Here is a graph of those measures. Mortgages are a nominal security, but housing returns are real. In other words, future mortgage payments are fixed, but net rent to the homeowner will rise with inflation. So, expected inflation is embedded in the mortgage interest payment while the mortgage principal remains fixed, but for the homeowner, rent and the property value inflate over time. So, expected inflation is the difference between the interest rate on mortgages and the return to the homeowner.
I like using these measures, but we quickly run into problems. First, most mortgages have a fixed rate, so the interest rate here is somewhat backward looking. But, even solving this problem would not solve all of our inflation issues. There is a difference between expected inflation premiums and experienced inflation. Since a mortgage is nominal and a home is real, owning a leveraged home is taking a long position on inflation. So, during periods of unusual inflation fluctuations, the real returns on homes remain fairly level, but the gains and losses on their short mortgage position are substantial. This makes measuring the reliability of no arbitrage pricing difficult. It would be nice if I had a long historical data set of real long term bond rates.
Source : accuracy of real rate, from most to least is: green, red, purple. |
Here is a graph that compares the 30 year mortgage rate to my measure of housing yields to arrive at an alternate measure of inflation premiums.
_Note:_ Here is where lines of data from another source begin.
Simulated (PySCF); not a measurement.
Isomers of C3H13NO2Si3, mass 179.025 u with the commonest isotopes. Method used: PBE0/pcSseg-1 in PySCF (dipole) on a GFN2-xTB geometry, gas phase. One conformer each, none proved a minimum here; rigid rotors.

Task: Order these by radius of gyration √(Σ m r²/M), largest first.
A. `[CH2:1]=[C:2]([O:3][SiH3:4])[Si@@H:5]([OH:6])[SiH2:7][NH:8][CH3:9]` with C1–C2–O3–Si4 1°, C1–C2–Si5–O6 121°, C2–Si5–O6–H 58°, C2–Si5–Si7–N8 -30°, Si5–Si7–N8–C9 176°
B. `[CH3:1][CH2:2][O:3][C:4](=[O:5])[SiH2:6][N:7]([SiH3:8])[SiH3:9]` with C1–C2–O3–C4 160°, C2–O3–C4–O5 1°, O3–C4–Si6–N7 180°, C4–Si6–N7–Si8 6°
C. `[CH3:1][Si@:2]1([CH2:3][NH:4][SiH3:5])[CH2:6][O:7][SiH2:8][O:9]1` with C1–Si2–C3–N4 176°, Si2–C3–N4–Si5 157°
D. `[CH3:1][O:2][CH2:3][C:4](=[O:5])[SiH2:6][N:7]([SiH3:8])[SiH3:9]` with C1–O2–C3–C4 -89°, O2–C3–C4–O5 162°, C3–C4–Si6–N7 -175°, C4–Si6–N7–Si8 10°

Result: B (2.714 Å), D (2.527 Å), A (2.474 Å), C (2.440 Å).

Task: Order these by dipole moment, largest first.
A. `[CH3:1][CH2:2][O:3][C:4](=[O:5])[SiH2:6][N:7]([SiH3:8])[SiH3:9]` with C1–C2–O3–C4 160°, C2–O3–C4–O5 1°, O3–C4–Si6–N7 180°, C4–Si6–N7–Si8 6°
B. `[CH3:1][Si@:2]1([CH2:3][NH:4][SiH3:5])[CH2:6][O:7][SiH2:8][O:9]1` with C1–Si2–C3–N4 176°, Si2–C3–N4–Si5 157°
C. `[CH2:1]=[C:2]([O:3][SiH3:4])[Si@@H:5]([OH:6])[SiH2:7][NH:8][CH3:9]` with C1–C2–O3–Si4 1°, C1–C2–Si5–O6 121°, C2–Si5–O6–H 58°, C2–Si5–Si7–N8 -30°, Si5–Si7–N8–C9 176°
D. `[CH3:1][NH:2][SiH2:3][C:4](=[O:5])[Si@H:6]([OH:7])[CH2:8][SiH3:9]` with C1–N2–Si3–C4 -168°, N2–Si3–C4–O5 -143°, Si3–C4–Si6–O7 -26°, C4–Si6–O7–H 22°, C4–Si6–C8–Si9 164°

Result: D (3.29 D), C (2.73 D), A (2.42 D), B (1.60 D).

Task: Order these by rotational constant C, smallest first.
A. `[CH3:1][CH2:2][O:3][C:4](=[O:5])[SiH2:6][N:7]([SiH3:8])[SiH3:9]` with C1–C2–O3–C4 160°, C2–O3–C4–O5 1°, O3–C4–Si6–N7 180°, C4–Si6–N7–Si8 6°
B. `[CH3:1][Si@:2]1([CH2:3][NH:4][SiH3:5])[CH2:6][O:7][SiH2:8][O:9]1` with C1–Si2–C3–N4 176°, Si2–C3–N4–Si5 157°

The blue line is the inflation premium implied by the effective aggregate interest rate paid by homeowners. |
This may not seem like a big deal. These are, admittedly rough measures, so the error bands implied by my visualizations are pretty broad compared to the ranges of each variable. But, it is important to also consider the counterfactual. One thing I think we can say here with confidence is that the idea that home buyers are not operating within typical models of financial tradeoffs and that home prices can be pulled into the stratosphere by naïve and hopeful buyers is not remotely supported by the data.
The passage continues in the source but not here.